The volume of a spherical balloon grows at a rate of $100\ cm^3/s\ $,what is the growing rate when the radius measures $50cm$.
I already know how to work this out, But I can't understand the problem 100%.
I was thinking about this problem and some doubts came up.
In the following example, the problem already give a related rate, that is, Volume over Time.
But then I thought, If the volume increases 100cm^3/s, The radius is also increasing, as the volume depends on the radius. But the radius will also grow only if the volume increases that is both measures are related.
As both rates are constants, if I change 50cm for 20 cm wouldn't the dr/dt be the same ?
I worked it out for both measures, and the results are not the same, I'm wondering why.
While the volume is increasing, the radius is increasing as well, so If the radius is increasing the dr/dt is changing ?

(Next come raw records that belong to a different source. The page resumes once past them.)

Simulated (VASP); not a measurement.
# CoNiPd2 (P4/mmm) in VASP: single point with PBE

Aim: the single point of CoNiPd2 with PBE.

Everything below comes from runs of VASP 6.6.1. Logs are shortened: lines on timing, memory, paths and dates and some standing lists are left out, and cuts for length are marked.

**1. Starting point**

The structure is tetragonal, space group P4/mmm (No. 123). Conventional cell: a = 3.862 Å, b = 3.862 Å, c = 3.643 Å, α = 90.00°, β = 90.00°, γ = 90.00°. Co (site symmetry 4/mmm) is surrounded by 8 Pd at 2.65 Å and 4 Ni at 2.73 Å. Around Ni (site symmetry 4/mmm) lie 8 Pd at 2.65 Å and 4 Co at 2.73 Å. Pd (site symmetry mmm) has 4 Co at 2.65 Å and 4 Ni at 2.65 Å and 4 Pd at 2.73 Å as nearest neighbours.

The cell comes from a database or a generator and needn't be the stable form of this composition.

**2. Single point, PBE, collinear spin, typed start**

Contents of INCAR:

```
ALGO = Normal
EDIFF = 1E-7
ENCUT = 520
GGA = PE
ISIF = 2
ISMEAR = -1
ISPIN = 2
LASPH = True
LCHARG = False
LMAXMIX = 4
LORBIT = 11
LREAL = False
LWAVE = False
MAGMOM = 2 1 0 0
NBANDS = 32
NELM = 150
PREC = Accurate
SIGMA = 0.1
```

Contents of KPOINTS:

I thought only the radius could variate, not the dr/dt.
I'm very confused.
@RoddyMacPhee As the sphere depends on the $R^3$ and not only on the R, I can say that the variation of the radius of the sphere will never be proportional to the variation of the volume of the sphere, because the radius will never grow proportionally to the rate of variation of the volume, because the volume will increase 100 unidades of $\ cm^3 \ $ per second.
and the radius will always be increasing in a exponential way, that is impossible to determine a ratio between your variation per second.
So, the rate of increase of the radius when it measures 50cm, means how much it increased to get to 50cm, and not a default increase per time until it measures 50 cm.